Sometimes I judge people. In the scriptures it says something about ‘righteous judgment’ and how we are supposed to do it and yadda but this isn’t righteous judgment. Let’s be honest, it might be (read: definitely is) insensitive and (quite possibly) rude, but sometimes I cannot help myself and I judge. And then I blog about it. I’m a double, maybe triple terrible person, but now that I’ve started I just have to tell you.
It’s these people that eat during class. No I am not talking to you occasional muncher, or you the person that has a meal every class period. Oh wait, I actually am talking to the latter group. HELLO. Today I was in my intro to social work class and a girl sitting a few rows in front of me had a banana and milk on her desk. Do you know what is the problem with this situation? It is this: the fact that it took her 1 hour and 15 minutes to eat that banana. Really girl that was sitting kind of in front of me? 75 minutes to eat a banana!?!
Let’s do an experiment, what is the fastest you can eat a banana? 15 seconds.
And what is the normal human banana eating rate? Approximately 2 minutes.
And for an ant or monkey? For an ant it is a month while a monkey does it in 3-5 minutes.
So according to my expert all knowing evaluation this girl is not a human, she is something that is in-between an ant and a monkey. A hamster maybe? A rat? An aardvark? I bet all of those take 75 minutes to eat a banana.
Now I do acknowledge that maybe she was eating slow because she was self-conscious or something. Nobody wants to just be eating a banana in the middle of class, that’s awkward (so what I'm saying is you probably shouldn't do it...) So considering that it only takes like 2 minutes to eat it you would think she could just eat it a little before class and then be done. I mean eating at her rate she is forced to pinch off a baby section of her banana once every 10 minutes and eat that section and then wait 10 more minutes with sticky fingers.
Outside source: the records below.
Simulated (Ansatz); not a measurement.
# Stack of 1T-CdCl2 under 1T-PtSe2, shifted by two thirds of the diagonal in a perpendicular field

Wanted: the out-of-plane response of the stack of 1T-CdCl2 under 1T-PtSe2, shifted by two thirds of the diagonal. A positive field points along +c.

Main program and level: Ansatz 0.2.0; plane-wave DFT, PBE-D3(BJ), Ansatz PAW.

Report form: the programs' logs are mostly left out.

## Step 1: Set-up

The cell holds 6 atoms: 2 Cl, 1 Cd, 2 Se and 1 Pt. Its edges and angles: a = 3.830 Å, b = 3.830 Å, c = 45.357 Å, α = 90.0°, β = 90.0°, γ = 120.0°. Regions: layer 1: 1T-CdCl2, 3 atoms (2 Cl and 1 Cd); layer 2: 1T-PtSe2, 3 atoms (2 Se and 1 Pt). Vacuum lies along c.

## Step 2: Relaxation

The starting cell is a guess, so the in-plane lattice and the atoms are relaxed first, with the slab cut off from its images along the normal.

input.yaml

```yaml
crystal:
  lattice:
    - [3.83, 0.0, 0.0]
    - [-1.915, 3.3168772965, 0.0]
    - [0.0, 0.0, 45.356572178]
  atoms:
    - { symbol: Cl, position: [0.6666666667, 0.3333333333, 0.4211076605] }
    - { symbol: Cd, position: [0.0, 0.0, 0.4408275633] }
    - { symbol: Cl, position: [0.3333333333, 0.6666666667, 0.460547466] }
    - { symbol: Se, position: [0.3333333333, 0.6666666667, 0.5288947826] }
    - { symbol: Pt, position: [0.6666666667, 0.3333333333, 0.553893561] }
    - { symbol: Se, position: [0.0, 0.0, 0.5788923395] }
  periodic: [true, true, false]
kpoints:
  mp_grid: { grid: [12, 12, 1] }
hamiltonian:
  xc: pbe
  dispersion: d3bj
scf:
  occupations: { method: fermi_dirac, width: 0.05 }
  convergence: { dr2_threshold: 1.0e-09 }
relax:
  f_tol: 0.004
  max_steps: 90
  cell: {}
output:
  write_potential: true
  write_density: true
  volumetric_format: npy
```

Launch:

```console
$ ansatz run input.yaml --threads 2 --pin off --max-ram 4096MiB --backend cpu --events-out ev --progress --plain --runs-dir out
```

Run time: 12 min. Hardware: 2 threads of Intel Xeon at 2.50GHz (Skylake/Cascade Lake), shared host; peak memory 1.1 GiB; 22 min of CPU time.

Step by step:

Conclusion: Don’t be a hamster, just eat your banana before class starts and then I won’t have to watch you pick at your food throughout all of class.
Addendum: As I was walking home from the same class I watched a girl do that thing where you pour the remnants of your chips (Doritos in this case) into your mouth so as to savor the goodness, which was uncomfortable for me because 1) gross, 2) what if she ran into me as she was concentrating on her Doritos and not my location in relations to hers and 3) she licked her fingers after which is, again, gross.
Final Conclusion: All I’m saying is, you can eat your banana in 75 minutes and you can lick your fingers after eating your chips but do not do it in front of me when I am trying to learn about saving people from poverty or when I am walking to my humble abode after learning about saving people from poverty. Is it really so much to ask?
My first day of school snacks that I ate at my house. Packed by another, wonderful (but lesser) Jessica. She also packed a lunch for Stacey to take on the plane to Jeru, hers included Ramen Noodles to be cooked on the plane somehow.
ps I will stop judging people now, I promise.
3 comments:
If i didn't know you/love you, I would hate you for this. You're a terrible person.
1. Never have bangs because Bod judge me.
2. Never eat because Bod will judge me.
I will just waste away over here--bangless.
That said, I like you a lot. VEGASSSSSS.
I also have the "fear of displaying bangs around Bod" fear in my life. I don't know the proper latin term for it, but it is oh so real.
Do I love you? Yes, very much so. I love this.